Carnevale’s criticism of the BLS data is nothing, however, compared to that of Cliff Adelman of the Institute for Higher Education policy, who, in commenting on Carnevale’s article, said “the base data are bizarre,” claiming the statistics misrepresented the numbers in some occupations (he focused on solar panel installers and like occupations) by a huge magnitude. Adelman simply misread the data -- badly -- as Carnevale himself has indicated in a response.
Before turning to Carnevale’s earnings-based argument, I want to comment on his remark about “statistical outliers such as bartenders, cab drivers and janitors with B.A.s and graduate degrees.… These kinds of mismatches between degrees and low-skilled jobs…are relatively small in number and don’t matter much….”
Hogwash. The BLS tells us that for waiters and waitresses alone, there are more than one-third of a million who hold B.A. degrees or more -- not an inconsequential number. And the BLS data would indicate that, in total, about 17 million college graduates have jobs that do not require a college degree. Not only is that 11 percent or so of the total labor force, hardly a “relatively small” number, but, more relevantly, it constitutes well over 30 percent of the working college graduates in the U.S. -- a number of mammoth proportions.
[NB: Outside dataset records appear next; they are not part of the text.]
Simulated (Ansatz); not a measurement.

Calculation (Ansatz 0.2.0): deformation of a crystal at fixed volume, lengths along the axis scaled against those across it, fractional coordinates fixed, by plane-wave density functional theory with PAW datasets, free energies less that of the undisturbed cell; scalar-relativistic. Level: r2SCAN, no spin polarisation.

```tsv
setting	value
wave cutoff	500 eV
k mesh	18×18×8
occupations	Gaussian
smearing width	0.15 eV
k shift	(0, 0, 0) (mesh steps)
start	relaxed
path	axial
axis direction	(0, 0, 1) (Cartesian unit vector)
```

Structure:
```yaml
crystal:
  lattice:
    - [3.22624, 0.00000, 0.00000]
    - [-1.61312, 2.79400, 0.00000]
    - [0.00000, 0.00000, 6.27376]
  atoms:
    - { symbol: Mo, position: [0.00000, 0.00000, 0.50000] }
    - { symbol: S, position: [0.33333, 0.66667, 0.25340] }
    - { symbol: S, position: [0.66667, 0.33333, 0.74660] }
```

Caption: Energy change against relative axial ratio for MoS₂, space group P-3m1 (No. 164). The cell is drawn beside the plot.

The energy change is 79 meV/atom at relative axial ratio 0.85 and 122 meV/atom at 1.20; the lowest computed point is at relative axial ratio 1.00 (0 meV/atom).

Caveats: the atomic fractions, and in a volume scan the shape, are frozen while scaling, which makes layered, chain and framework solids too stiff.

Carnevale argues that a large portion of these persons are short-term in these jobs, and that they typically move on into more appropriate jobs later on. I am the first to admit the turnover rate of waiters is greater than that of physicians, but so what? If roughly one-third of college graduates in general are in jobs not requiring college-level training, that is far more than frictional unemployment -- workers temporarily taking a low paying job while awaiting more permanent employment. And that certainly is not simply a function of the recession, although that phenomenon no doubt has aggravated the problem.
The Earnings Data
Carnevale is absolutely correct that college graduates on average earn more than those with lesser formal educational certifications. And I would agree that on average college graduates have a higher productivity per worker (justifying the higher pay) than those merely possessing high school diplomas. Therefore, for many, going to college is a good personal investment decision.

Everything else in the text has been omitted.